Common touch … Bill Shankly at Anfield in 1973. Photograph: PA Archive/Press Association
Common touch … Bill Shankly at Anfield in 1973. Photograph: PA Archive/Press Association

Shankly: Nature's Fire review – reverent portrait of Liverpool FC legend

This article is more than 6 years old

Liverpool greats line up to pay tribute to tough-nosed Scottish football manager Bill Shankly in this sweeping, melancholic documentary

An unmistakable air of regret and melancholy hangs over this – understandably – hagiographic portrait of Bill Shankly, the tough-nosed Scot who singlehandedly yanked Liverpool FC from second-division also-rans to the all-conquering force they became in the 1970s and 80s. Partly it’s down to a somewhat downbeat framing device that follows a coach-load of family and fans to Shankly’s now-demolished birthplace in a mining village in Ayrshire. But it is also due to Shankly’s well-known, and seemingly much-regretted, decision to abruptly resign his position in 1974, shortly after Liverpool’s celebrated victory over Newcastle in the 1974 FA Cup final.
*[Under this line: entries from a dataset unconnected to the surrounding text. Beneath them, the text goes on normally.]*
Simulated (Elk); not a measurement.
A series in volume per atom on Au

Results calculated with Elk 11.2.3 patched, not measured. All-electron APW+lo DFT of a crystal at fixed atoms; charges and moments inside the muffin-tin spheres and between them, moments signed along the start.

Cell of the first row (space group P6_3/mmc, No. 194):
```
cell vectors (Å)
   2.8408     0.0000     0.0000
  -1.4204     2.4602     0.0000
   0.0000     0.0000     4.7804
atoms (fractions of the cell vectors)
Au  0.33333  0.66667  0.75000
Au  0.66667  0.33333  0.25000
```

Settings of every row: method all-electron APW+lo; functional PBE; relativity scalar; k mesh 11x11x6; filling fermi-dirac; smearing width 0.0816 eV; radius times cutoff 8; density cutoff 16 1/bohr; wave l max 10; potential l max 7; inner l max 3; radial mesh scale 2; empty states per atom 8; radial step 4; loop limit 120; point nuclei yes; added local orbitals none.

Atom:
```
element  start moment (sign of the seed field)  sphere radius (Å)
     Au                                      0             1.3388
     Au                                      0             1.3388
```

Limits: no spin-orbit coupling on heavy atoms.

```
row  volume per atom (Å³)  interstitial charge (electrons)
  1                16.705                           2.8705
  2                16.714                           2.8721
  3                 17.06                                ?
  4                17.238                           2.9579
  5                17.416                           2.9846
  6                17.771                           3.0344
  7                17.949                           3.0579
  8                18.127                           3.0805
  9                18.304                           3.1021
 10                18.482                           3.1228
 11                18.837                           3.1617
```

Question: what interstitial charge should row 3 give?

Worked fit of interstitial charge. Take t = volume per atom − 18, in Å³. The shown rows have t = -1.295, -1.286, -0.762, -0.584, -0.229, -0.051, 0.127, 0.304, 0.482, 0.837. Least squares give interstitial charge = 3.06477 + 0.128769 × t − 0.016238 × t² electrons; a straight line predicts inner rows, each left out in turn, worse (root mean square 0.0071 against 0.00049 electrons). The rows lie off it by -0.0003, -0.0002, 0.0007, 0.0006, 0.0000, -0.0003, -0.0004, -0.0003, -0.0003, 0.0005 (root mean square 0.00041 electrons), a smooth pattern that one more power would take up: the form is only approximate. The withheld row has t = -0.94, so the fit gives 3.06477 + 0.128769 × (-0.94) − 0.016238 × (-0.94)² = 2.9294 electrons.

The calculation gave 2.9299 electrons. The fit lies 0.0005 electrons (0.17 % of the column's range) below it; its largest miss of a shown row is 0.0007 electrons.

This documentary, directed by Mike Todd, covers all the bases: including Shankly’s time as a player with Carlisle and Preston North End and his first strides into management with Huddersfield. But the meat of the story comes, of course, when he arrived at Liverpool in 1956 and, according to the profusion of talking heads Todd captures, set the club’s ambitions ever higher. In a demonstration of how the FA Cup now appears to have lost much of its lustre, Liverpool’s cup triumph in 1965 seemed to carry more weight than their league title a year earlier.

Todd’s documentary is good at stressing Shankly’s identification and credibility with the man in the street – AKA, the fans – as well as approaching the ticklish subject of his reluctant ruthlessness when key members of his 1960s team needed moving on and replacing. I’d have liked a bit more insight into Shankly’s football brain – what style and tactics, other than his general enthusiasm, did he bring to game? – and there is surprisingly little of the man himself in the film. Perhaps he was camera shy, or was operating in an era when managers were not expected to represent their teams quite so much as they are now. Whatever else, the queue of Liverpool greats lining up to eulogise the man himself, and the debt they owed him for their own careers, is undeniably impressive.